Q. Throughout your music you touch on a number of political topics and the affects they have on the people within a number of countries from Palestine, Syria to North America. Why do you feel it is important to you to cover these topics?
My true intention is not to merely be a rapper, if I am to be honest. What I genuinely want is to contribute in the best way possible to the liberation of humanity. I see hip-hop as a potential contribution to this process, because to be honest our youth are listening to the sounds of rap music more so than they are to any political leaders. Our young people are generally very intelligent, but also very alienated from political life for very good reasons. It is my hope that hip-hop will do for many what it did for me— to bring them closer to wanting to transform the world. There is also an important element that I need to discuss, which is that as good as most “conscious” rappers are, there is still serious misunderstanding in hip-hop in regards to the most important political issues of the day. For instance, the U.S. and NATO are on the verge of overthrowing the last remaining pan-Arab, nationalist, and socialist-oriented state in the Middle East: Syria. Honestly, we live in an age where revolutionary political leadership is seriously missing. If we had it—like Cuba and Venezuela do, for instance–we would be able to have the clarity to understand that revolution and counter-revolution are diametric opposites and that we should stand with the Syrian state against imperialism. However, we are missing this leadership and increasingly getting it from rappers who just don’t know any better. Thus, we’re winding up confused and if anything, contributing to something that is more than likely actually going against our true intentions, which is supporting counter-revolution and imperialism.
Q. On your latest album History Will Absolve Us you cover the very serious topic of female abuse. Many people feel that our governments and police do not really take the issue of violence towards women seriously. What do you feel we can do as the people to combat this issue?

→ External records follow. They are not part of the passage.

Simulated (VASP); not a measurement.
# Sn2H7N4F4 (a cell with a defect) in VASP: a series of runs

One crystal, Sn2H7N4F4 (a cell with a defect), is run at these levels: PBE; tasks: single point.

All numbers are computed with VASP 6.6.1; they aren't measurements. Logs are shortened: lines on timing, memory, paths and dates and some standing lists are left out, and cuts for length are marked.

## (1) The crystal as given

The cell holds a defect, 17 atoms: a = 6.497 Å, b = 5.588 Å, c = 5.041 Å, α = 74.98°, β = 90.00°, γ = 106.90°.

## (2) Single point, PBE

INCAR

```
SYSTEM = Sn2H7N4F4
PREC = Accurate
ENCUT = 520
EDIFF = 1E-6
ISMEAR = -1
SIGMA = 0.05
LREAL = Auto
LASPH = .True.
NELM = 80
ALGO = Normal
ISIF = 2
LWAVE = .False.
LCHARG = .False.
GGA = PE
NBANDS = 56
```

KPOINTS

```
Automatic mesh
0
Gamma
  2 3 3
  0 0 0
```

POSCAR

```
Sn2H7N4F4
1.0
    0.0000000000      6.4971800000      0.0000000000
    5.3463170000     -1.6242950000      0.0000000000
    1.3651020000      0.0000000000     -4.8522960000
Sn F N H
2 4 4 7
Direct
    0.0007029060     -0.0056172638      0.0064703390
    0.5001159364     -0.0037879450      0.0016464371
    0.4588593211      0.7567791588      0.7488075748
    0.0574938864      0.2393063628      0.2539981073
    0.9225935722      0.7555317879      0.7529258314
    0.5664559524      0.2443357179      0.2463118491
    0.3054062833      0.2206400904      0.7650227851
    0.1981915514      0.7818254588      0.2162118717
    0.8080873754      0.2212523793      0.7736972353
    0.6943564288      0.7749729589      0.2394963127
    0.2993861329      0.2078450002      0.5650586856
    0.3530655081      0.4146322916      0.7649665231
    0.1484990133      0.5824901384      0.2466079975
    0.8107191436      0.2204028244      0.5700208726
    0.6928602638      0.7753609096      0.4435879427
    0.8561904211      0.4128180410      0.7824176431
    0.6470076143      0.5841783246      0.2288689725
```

Women are — or should be — equal with men in every single respect. This is the essence of what I am trying to get across. Lots of rappers have songs where they “give props” to the women in their life or say that women should be “respected”. I think we need to go way beyond that. My understanding is that it is because of the capitalist system that women have been relegated to secondary and subservient positions in society, where they are merely looked at as either sexual objects or as mothers. Women are not naturally inferior to men. They are inferior only in the context of this oppressive system that needs to be thrown off our backs. Domestic violence, which affects one in four women in both the UK and the United States, is an expression of the alienation that both men and women experience because of this backward social system. Often, men feel so furious with their lack of “progress” in society because of the immense pressures to “succeed” (where they really can’t because upward mobility is a joke) that they will take out their frustrations on their partners, who they are told are essentially their property. Many women feel compelled to surrender to their men. There’s much more to be said here, and it’s deeply complex in many ways, but on the surface it is as simple as saying that capitalism enslaves women and their liberation will only begin with the establishment of socialism.
Q. As an artist who covers a wide range of political topics who would you say were some of your main influences with in your music?
Definitely dead prez, who I have had the pleasure and opportunity to work with over the last several years of my career. Also, amazing artists such as Talib Kweli, Mos Def, Nas, KRS-One, my close friends Rebel Diaz and Lowkey. My favorite MC of all-time is Tupac Shakur, and I enjoy every type of music beyond the boundaries of hip-hop as long as it’s pleasurable to the soul.
Q. You were very heavily involved in the occupy movement in New York. Could you talk a bit about why you felt it was important to get involved and what you feel it achieved?
I lived for many years in the poorest district of the United States, which was Hunts Point in the South Bronx. There, I saw folks like Rebel Diaz doing incredible work. In addition, I was involved with revolutionary political organizations, because I have always considered organization to be the essence of the fight back. Doing so alone will not yield any results. Change comes through the organized people. At the time of OWS, I was involved with the Party for Socialism and Liberation (PSL). As a Marxist group, the PSL understood the significance of the Occupy movement as the largest protest movement in the country in nearly 40 years. Occupy showed that the people are not dormant, nor ignorant. It proved that the masses have an understanding that there is something fundamentally wrong in society—that is makes no sense at all for the rich to be getting excessively richer while the majority struggle to make ends meet. The movement had great contradictions, but was at the end of the day above all an expression that the people when fed up will begin to fight back—one day we will not merely fight, but win.
Q. As a people what do you think the main battles that we at the moment need to overcome so we can live in a more unified global society?
We need political organization. This can not be understated. The toiling peoples of the planet, the wretched of the earth, the impoverished, the oppressed, require political education and organization. There is no hope without this, period. There has never been an example of revolutionary change anywhere in the world that was not preceded by the building of an organization or organizations that could carry out this transformation. As far as the idea of a unified society, it will only come when we live in a fraternity of nations. This will only happen once imperialism is done away with, and when capitalism is abolished from the pages of history. The dustbin is waiting to receive the decadent system that trashes the world and reduced more than two thirds to slaves. The future belongs to humanity, to participatory democracy, to equality.
Q. Lastly what can we expect from Marcel Cartier in the future?
I will do whatever I can to best contribute to the new world that we need to build. Hip-Hop is one component of this. It’s important, but if it ceases being so tomorrow then I will be obligated to pick up whatever other tools are necessary to continue humanity’s march toward liberation.